Arbitrariness of Premises: The freedom to redefine "why this set/distribution was chosen" after the fact.
Over-supply of Explanations: The dissipation of responsibility by adding new parameters or model interpretations post-incident.

2.2 Isomorphic Mapping and Gaps with OR Concepts

GhostDrift extends the "freedom constraints" familiar to OR (used to ensure feasibility) into the channels of explanation and accountability.

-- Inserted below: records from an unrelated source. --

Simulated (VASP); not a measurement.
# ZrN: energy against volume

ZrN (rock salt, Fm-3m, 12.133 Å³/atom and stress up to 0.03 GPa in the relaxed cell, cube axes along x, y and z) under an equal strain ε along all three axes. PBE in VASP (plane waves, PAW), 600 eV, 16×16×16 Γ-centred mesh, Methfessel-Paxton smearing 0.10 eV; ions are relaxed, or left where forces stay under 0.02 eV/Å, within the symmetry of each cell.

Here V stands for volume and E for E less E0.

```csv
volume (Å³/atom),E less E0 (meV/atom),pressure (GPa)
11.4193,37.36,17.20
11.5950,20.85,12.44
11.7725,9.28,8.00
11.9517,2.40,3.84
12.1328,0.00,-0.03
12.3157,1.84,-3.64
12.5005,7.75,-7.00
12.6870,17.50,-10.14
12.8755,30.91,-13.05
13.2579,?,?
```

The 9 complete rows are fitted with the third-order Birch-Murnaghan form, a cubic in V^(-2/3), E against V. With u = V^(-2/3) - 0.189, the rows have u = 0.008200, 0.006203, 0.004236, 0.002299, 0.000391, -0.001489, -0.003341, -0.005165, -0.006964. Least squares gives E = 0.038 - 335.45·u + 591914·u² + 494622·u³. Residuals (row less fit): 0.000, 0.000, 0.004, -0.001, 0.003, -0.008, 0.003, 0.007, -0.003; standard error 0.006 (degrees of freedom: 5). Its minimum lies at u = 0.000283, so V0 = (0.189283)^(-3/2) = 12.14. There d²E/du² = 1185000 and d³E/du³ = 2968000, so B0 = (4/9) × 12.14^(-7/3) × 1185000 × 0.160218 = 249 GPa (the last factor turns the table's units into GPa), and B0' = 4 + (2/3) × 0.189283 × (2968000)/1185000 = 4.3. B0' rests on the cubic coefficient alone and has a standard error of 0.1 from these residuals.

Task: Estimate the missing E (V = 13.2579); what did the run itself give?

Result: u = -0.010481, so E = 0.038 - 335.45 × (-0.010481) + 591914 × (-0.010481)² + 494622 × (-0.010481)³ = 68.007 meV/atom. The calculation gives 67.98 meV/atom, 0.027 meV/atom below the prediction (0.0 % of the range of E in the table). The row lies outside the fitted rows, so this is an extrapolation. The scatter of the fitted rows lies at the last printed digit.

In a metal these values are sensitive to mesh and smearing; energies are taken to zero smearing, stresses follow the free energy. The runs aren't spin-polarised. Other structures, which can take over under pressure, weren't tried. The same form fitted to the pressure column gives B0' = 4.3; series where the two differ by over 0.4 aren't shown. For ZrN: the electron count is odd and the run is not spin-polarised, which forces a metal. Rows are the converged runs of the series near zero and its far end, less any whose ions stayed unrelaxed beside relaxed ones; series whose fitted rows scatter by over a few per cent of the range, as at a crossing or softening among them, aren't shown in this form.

(1) Non-anticipativity / Information Filtration:
- Existing: Decision $x_t$ cannot depend on future information $\mathcal{F}_t$.
- GhostDrift: Post-hoc rationalization is a violation of "explanation non-anticipativity." GhostDrift restricts the generation of explanation $e$ to the catalog $E_{pre}$ fixed at the decision time $\mathcal{F}_{decision}$.
(2) Policy Space Constraints:
- Existing: Decisions must be chosen from an allowed policy class $\Pi$ ($\pi \in \Pi$).
- GhostDrift: Justifications must be chosen from an allowed explanation catalog $E_{pre}$ ($e \in E_{pre}$).
(3) Commitment / Time Consistency:
- Existing: Rules ensuring that future re-optimization does not destroy the current plan.
- GhostDrift: Demands "Time Consistency of Explanation Procedures." It prohibits the redistribution of responsibility through post-hoc redefinition.

3. Mathematical Definition: Fixation as a Specification

3.1 Minimal Formalism

Decision Variable: $x \in X$
Event (Scenario): $\omega \in \Omega$
Observation/Evidence (Audit Log): $s \in S$
Explanation (Justification Procedure): $e \in E$
Verifier: $V_e : X \times S \to \{0,1\}$

3.1.1 Closure of the Explanation Catalog $E_{pre}$

$E_{pre} := \{ e_1, \dots, e_M \}$ is a finite set of justification IDs fixed before the decision. Each $e_i$ is a tuple $(id_i, spec_i, V_i)$, where $V_i$ is a hard-coded verification logic.

3.1.2 Freeze and Acceptance Conditions

Before the decision, a commitment value $h$ is created and published:

$$h := \text{Commit}(E_{pre}, U, \text{Schema}_S)$$

The acceptance condition is defined as:

$$\text{Accept}(h, x, s, e) := [\text{Verify}(h, s)=1] \land [e \in E_{pre}(h)] \land [V_e(x, s)=1]$$

3.2 Theorem: Post-hoc Impossibility (Procedural Infeasibility)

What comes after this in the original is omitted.